Traditional values will be our future advantage

By Richard A. Oppel

My dear friend Tim McGuire of Minneapolis was picking on me. He said I wasn’t nearly as much of a backward traditionalist “as the reputation you work so hard to cultivate.”

I took it as a compliment.

I do believe strongly in traditional newspaper values, as I know most ASNE members do. I am passionate about accuracy, fairness, balance and connection to community; about the power of strong reporting harnessed to great writing; about depth, courage, independence and the classical watchdog role of the newspaper.

I believe we editors must be persuasive and passionate in working to sustain those values through changes in culture, technology, competition and media ownership, knowing that our colleagues in other divisions of the newspaper count on us to speak out.

But as the pace of change accelerates, the pressures increase.

For example, how does your Sunday circulation look?  You are fortunate if you’re holding steady. Editors tell me of losses against a year ago of 1,000 papers, 4,000 papers — even 40,000.

Yet I’m optimistic about the future.

We editors have many reasons to be grateful for the enduring strength of our newspapers. The industry is strong and robust. Our pages are more substantive, brighter and more professional than ever. Advertising revenues are strong.

We remain the most “mass” of all mass media. Television is being battered harder than we by the movement to the use of the Internet for news.

But a newspaper editor can hardly take comfort in knowing his airplane will crash slightly later than the other person’s.

All of this is why I created a Leadership Committee this year and asked Jennie Buckner to chair it. Jennie, who succeeded me seven years ago as editor of The Charlotte Observer, is full of energy and commitment in driving one of ASNE’s most important groups. And leadership will be the theme of the 2001 convention in Washington.

Jennie has drawn together a committee loaded with talent, including key figures from three of our profession’s important academies, the American Press Institute, the Newspaper Management Center at Northwestern University and the Poynter Institute.

Buckner also has enlisted the assistance of the McCormick Tribune Foundation, directed by Vivian Vahlberg, who has become an indispensable ally of ASNE.

Buckner and her committee have hired Dr. Sharon Peters, a former newspaper editor and researcher, to prepare a questionnaire on leadership and management that will be sent to participants at more than 20 newspapers. Peters will have analyzed and interpreted the data when Buckner’s committee holds a symposium at Cantigny, Col. Robert McCormick’s historic estate in Chicago, on Dec. 4-6.

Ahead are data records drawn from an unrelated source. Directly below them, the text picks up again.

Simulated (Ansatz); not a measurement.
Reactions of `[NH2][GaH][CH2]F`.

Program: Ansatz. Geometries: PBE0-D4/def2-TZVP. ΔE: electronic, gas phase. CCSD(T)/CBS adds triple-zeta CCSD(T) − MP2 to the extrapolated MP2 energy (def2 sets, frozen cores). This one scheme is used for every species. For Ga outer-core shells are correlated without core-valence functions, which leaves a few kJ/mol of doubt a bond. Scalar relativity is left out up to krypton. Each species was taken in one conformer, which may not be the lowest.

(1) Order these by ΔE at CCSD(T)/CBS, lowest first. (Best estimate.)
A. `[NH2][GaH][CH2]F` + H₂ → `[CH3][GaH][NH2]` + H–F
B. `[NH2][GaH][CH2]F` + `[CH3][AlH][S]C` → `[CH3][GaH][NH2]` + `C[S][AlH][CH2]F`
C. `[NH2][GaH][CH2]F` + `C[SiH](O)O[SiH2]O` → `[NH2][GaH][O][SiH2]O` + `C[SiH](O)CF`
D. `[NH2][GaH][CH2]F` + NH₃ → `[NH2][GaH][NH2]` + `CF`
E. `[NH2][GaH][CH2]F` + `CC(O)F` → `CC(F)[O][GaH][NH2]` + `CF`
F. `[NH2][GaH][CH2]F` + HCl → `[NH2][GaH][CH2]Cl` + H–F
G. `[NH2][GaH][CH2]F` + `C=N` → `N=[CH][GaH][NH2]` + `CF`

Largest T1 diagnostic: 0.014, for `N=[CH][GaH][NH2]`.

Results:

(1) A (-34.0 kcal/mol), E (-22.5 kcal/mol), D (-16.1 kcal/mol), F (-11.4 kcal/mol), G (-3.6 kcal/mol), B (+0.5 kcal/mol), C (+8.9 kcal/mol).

Some of our profession’s most successful leaders will convene for a discussion of leadership.  An edited account of that dialogue will be produced for distribution at the ASNE convention.

Attendance at Cantigny is limited, regrettably, to about 40. But it is our hope that the best of the meeting will be replicated at the 2001 convention.

Buckner describes her intent:  “This is a call to action as an industry. Are we doing all we can to attract a new generation of leaders? Is newsroom leadership being valued and heard?”

When I look at my own newsroom today, I know the more than 200 staffers are the best and most reliable journalists in Central Texas.

Today we do our work on newsprint and the Web.

I hope in 10 years that the Austin American-Statesman’s staff will be larger, more skilled and more indispensable to our readers. But I know newsprint will be of gradually declining importance. We must work harder to extend our brand across other media, and figure out ways to make a profit for our owners.

Newspapers in Chicago, Fort Lauderdale, Minneapolis, Orlando, Sarasota, Tampa and other cities are leading the way, but all of us will be affected in larger ways soon.

Ultimately, our real competitive advantage will be those old values of journalism that separate our work from the speeding slipstream of gossip and unreliable information, untouched by an editor’s hand, flowing at citizens in a world of disintermediated media.

Getting to that future state, with our hides intact, will be invigorating. We hope ASNE can come along on the journey, and fight alongside you.

Oppel, ASNE president, is editor of the Austin (Texas) American-Statesman.